Gonzalo Garcia-Castro

TLDR: install MBROLA in your Unix-based instance using this bash script

It’s been some time since my last post. We’ve been pretty busy starting the new lab and setting up the new studies of the NeuroDevCo group. I hope we can share our progress soon! Meanwhile, I’m here presenting one of the earliest outputs of the GALA project: pymbrola: a Python interface to the speech synthesiser MBROLA. This is a two-part blog post. Here, I provide a detailed guide on how to get MBROLA up and runnig on your machine. This is a pre-requisite for using the pymbrola package. In an upcoming post, I’ll illustrate how pymbrola works.

About MBROLA

MBROLA (Dutoit et al., 1996) is a speech synthesis software developed in the 90s by Thierry Dutoit and Vinvent Pagel. Vaguely, it consists in a database of naturally pre-recorded diphones (combinations of two phones, like /ke/ or /li/), which are put together according to form the desired string of sounds that the user inputs. The result is an intelligible, yet somewhat robotic-like speech stored in a WAV file. The actual machinery behind MBROLA is much more complex than this, and the particular mechanisms that merge pre-recorded diphones is, to date, an important breakthrough in linguistics and speech synthesis research.
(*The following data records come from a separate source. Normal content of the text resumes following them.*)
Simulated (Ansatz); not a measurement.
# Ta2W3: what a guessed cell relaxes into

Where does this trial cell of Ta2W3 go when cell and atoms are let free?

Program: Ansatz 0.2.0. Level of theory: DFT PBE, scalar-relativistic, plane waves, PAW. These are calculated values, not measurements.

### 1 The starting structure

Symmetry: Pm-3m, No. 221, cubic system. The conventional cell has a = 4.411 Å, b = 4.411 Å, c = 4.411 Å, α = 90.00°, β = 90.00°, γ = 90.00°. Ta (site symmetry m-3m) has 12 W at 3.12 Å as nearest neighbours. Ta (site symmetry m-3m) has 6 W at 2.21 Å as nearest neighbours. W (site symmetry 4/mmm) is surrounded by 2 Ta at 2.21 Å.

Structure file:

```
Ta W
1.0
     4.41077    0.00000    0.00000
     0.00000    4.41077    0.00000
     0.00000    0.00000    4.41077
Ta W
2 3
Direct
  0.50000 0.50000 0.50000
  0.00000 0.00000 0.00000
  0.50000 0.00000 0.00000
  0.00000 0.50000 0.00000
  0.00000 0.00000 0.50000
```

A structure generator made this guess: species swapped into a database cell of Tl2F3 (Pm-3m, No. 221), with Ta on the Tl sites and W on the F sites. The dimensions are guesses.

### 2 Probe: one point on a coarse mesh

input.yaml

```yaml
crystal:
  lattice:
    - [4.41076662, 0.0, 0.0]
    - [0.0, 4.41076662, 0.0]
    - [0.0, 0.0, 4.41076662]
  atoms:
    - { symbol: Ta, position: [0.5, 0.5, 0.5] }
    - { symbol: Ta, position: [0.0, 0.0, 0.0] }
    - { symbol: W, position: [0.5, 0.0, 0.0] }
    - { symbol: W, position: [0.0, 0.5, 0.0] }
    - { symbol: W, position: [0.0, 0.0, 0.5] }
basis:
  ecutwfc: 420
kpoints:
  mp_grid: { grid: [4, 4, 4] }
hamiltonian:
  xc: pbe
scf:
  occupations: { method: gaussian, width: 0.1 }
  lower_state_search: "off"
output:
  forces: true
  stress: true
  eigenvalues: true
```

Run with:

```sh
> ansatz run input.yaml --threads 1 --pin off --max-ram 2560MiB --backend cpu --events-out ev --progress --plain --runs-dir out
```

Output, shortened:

Dutoit, T., Pagel, V., Pierret, N., Bataille, F., & Van der Vrecken, O. (1996). The MBROLA project: Towards a set of high quality speech synthesizers free of use for non commercial purposes. Proceeding of Fourth International Conference on Spoken Language Processing. ICSLP’96, 3, 1393–1396.

More recent speech synthesisers have been released since MBROLA, most of which produce a much more natural-sounding output. These models work very differently compared to MBROLA: they are being trained on massive amounts of text and speech data, and become very good at finding out how particular combinations of characters are supposed to sound like when read aloud. This is very convenient when one simply wants some text to be “read” aloud by the machine.

MBROLA works in a very different way. First, MBROLA¹ takes phonetic symbols as input. It then looks up which diphones are available in the database of a particular language, and then puts them together to produce a sound using the aforementioned MBROLA algorithm. This is one of the best features of MBROLA: it provides fine-grained control over the phonology of the output. The user can also specify the duration of each phone, and modulate the pitch contour in an almost arbitrary way. Most importantly (IMO), the input consists in phonetic symbols, which provides much more control over the phonological features of the segments present in the output. For these reasons, many psycholinguistics researchers have relied on MBROLA to synthesise their auditory speech stimuli for experiments when fine control is required. For instance, this is the input that MBROLA takes to generate the word “caffè” (/kafˈfɛ/) in Italian:

¹ MBROLA stands for the name of such algorithm, Multi-Band Resynthesis OverLap Add.

; caffè
; first number after the phonetic symbol indicates the duration of the segment
; the rest of the numbers indicate F0 contour.
_ 10
k 100 200 200
a 100 200 100 100 200
f 100 200 200
f 100 200 200
E1 100 200 200
_ 10

MBROLA is not currently being mantained, and their main website is down. Plus, there aren’t many up-to-date resources out there explaining how to use MBROLA. Getting MBROLA to run in your computer can be a bit daunting, so after having gone through it, I hope this small guide can help other people do it in a less painful way.

Setting up MBROLA

Install the Windows Subsystem for Linux (WSL)

Tip

If already on Ubuntu or macOS, you may skip this step.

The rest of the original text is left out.